The Harvard Five was a group of architects that settled in New Canaan, Connecticut during the 1940s. Influenced by Walter Gropius, founder of the Bauhaus movement and head of the architecture program at Harvard, the Five – John Johansen, Marcel Breuer, Landis Gores, Philip Johnson and Eliot Noyes– made excellent contributions to modern architecture in New Canaan.
The homes that these architects created captured the zeitgeist of an era – the optimism, the innovation. Exposed steel beams, dramatic lines, and minimalistic details caused many of these homes to appear in stark contrast to the more bucolic, clapboard colonials that were commonplace in New Canaan. The use of transparent materials like plastic, or glass (most famously in the case of Philip Johnson’s home), served to take these stark forms and integrate them with the surrounding landscape, blurring the line between indoors and out.
They transcended the Traditional, using materials and forms that were unprecedented in architecture at the time. Yet they did not completely forget the precepts of Classical architecture, drawing from greats like Palladio, as evidenced by the beautiful symmetry found in Johansen’s 1957 Warner House, as well as its scaled-back decadence captured in its vaulted gold-leaf ceilings, terrazzo floors, and ebonized-wood cabinets.

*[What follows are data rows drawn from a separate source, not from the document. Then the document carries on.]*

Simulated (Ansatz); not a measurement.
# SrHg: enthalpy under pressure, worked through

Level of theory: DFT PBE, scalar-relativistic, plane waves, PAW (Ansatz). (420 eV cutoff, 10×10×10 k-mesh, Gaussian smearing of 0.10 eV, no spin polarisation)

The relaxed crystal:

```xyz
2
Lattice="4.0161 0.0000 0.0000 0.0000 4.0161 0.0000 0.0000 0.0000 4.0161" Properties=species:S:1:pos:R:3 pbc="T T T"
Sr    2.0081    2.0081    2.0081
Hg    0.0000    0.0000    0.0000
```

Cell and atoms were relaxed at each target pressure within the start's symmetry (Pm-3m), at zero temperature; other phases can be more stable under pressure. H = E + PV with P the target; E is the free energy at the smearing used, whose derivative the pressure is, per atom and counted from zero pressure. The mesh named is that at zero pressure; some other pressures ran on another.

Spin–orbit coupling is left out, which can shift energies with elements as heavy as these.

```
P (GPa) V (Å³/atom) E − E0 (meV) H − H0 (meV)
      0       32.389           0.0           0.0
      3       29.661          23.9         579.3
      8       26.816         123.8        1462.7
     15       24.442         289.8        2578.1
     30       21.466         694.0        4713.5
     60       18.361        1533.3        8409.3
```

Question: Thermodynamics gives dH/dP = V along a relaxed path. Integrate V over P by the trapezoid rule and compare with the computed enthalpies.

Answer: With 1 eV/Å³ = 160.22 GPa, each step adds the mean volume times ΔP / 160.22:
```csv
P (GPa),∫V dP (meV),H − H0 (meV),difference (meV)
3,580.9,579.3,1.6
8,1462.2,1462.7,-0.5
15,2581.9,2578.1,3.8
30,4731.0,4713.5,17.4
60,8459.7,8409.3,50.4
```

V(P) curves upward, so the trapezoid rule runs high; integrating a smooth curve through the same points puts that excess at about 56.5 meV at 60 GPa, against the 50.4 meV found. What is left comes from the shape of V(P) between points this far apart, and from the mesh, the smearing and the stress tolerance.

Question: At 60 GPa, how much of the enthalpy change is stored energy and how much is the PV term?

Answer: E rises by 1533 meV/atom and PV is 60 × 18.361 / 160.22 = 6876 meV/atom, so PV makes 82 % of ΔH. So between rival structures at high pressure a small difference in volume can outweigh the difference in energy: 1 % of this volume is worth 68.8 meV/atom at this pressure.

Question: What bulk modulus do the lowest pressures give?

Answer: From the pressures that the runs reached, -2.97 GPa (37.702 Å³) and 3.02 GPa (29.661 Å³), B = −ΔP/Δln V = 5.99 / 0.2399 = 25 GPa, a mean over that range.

New Canaan is recognized across the country for its many midcentury modern homes including the famous Johnson’s Glass House and the Landis Gores House. Four are listed on the U.S. National Register of Historic Places: the Landis Gores House, the Richard and Geraldine Hodgson House, the Philip Johnson Glass House, and the Noyes House. With many of the midcentury modern creations being threatened with demolition, or renovation without respect for a homes’ architectural roots, it is important to remember the artistry and contributions of the Harvard Five, as well as push for the preservation of these important pieces of architectural history.